Proving the finiteness of Expectation given a geometric condition

Question

For a non-negative integer-valued random variable $X$, it is given that $P(X > kN) \le p^k$ for any $k \ge 1$ with some fixed $0 < p < 1$ and fixed $N > 0$, then show that $E[X] < \infty$.

My approach :

We know that for an integer valued RV which is non-negative, $E[X]=\sum_{i=0}^{\infty}P[X>i]$.
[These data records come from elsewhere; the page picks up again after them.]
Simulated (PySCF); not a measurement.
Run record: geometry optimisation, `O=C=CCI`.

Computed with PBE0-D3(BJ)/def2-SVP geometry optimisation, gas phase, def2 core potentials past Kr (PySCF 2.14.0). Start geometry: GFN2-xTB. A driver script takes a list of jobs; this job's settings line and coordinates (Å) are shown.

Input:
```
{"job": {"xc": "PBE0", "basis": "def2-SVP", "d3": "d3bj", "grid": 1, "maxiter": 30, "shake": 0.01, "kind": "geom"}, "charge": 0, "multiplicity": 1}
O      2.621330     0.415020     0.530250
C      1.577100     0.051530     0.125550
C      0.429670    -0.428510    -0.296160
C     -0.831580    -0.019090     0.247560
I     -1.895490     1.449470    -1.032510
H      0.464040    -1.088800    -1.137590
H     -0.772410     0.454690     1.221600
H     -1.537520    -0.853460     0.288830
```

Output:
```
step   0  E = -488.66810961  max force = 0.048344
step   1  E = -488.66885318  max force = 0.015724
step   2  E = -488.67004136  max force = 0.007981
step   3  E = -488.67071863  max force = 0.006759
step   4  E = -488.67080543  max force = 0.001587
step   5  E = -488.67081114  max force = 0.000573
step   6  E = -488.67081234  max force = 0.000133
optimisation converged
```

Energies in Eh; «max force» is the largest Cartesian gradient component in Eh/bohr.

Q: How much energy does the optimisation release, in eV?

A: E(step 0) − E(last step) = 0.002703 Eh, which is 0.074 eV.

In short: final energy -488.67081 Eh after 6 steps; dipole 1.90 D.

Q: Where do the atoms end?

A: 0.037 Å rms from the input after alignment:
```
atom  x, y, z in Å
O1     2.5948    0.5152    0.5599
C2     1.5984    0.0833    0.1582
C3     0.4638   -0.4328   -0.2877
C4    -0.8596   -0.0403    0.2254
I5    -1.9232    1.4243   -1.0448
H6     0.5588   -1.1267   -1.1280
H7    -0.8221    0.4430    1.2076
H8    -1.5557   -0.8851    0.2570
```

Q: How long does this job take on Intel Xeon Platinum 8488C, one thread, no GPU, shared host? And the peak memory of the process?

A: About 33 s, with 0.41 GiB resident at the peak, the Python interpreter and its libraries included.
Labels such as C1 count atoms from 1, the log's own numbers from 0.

My plan was to take $k=\frac{i}{N}$ and thus $E[X]$ is bounded above by a geometric series. But the only caveat is that $k$ in my case might not be $\ge 1$. I am stuck here! Anyone with other ideas?

Answer 1

Note that $\{kN: k \in \mathbb{N}_0\} = N\mathbb{N}_0 = \{0, N, 2N, 3N, \cdots\}$. Note that \begin{align*} P(X > i) \le P(X > kN) \quad \text{whenever } kN \le i < (k+1)N \end{align*} and so \begin{align*} E[X] = \sum_{i=0}^{\infty} P(X > i) \le N \sum_{k=0}^{\infty}P(X > kN) \le N\sum_{k=0}^{\infty} p^k = \frac{N}{1-p} < \infty \end{align*}

Answer 2

Let $Y=X/N$. Since $P(Y>0)\leq 1$ and $P(Y>i)\leq p^i$ for all $i\geq 1$, we have: $$E(Y)=\sum_{i=0}^\infty P(Y>i)\leq 1+\sum_{i=1}^\infty p^i = \frac{1}{1-p} < \infty.$$ The result follows (and $E(X)\leq N/(1-p)$).